Few political consultants have had a client fail quite as spectacularly as Paul Manafort's did in Ukraine in the winter of 2014.

President Viktor F. Yanukovych, who owed his election to, as an American diplomat put it, an ''extreme makeover'' that Mr. Manafort oversaw, bolted the country in the face of violent street protests. He found sanctuary in Russia and never returned, as his patron, President Vladimir V. Putin, proceeded to dismember Ukraine, annexing Crimea and fomenting a war in two other provinces that continues.

Mr. Manafort was undaunted.

Within months of his client's political demise, he went to work seeking to bring the former president's disgraced party back to power, much as he had with Mr. Yanukovych nearly a decade earlier. Mr. Manafort has already had some success, with former Yanukovych loyalists - and some Communists - forming a new bloc opposing Ukraine's struggling pro-Western government.

And now Mr. Manafort has taken on a much larger campaign, seeking to turn Donald J. Trump into a winning presidential candidate.

With Mr. Putin's Russia becoming a focus of the United States presidential campaign, Mr. Manafort's work in Ukraine has come under scrutiny - along with his business dealings with prominent Ukrainian and Russian tycoons.

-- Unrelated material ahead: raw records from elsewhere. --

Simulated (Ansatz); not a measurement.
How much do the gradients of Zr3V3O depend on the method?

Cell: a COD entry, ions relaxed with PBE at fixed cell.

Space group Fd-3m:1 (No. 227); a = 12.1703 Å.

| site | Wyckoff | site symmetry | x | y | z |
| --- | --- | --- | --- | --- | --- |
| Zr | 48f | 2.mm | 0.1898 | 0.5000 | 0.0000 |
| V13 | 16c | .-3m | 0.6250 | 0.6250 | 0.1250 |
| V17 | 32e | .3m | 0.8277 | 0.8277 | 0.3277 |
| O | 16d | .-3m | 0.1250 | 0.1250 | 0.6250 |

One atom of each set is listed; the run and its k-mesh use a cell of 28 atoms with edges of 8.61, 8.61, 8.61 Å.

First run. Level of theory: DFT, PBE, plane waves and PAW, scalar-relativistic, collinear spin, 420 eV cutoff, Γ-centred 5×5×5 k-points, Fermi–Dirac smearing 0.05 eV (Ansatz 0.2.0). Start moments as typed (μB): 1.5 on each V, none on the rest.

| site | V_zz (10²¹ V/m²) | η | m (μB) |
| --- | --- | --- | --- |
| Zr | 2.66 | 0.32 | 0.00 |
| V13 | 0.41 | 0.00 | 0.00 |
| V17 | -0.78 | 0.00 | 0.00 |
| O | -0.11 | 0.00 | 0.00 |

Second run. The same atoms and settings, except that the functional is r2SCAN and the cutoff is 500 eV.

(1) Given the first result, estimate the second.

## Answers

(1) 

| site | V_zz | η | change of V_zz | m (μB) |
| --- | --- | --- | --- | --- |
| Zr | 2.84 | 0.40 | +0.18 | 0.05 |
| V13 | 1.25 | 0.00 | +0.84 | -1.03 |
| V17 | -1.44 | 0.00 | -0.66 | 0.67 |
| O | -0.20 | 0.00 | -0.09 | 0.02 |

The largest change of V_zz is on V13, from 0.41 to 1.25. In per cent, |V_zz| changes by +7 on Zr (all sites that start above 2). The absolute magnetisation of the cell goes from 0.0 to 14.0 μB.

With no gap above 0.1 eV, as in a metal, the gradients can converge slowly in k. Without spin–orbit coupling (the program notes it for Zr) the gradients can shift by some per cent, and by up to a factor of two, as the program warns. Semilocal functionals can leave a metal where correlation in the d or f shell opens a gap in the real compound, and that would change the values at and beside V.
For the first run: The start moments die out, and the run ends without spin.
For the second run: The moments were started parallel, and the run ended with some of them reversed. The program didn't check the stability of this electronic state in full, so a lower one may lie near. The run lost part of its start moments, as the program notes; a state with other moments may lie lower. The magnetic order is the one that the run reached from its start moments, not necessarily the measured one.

After disclosures of a breach of the Democratic National Committee's emails - which American intelligence officials have linked to Russian spies - Mr. Manafort and Mr. Trump are facing sharp criticism over what is seen as an unusually sympathetic view of Mr. Putin and his policies toward Ukraine. That view has upended decades of party orthodoxy toward Russia, a country that the previous Republican presidential nominee, Mitt Romney, called ''our No.1 geopolitical foe.''

On Sunday, Mr. Trump even echoed Mr. Putin's justification of the annexation of Crimea, saying the majority of people in the region wanted to be part of Russia, remarks that were prominently featured on state news channels in Moscow.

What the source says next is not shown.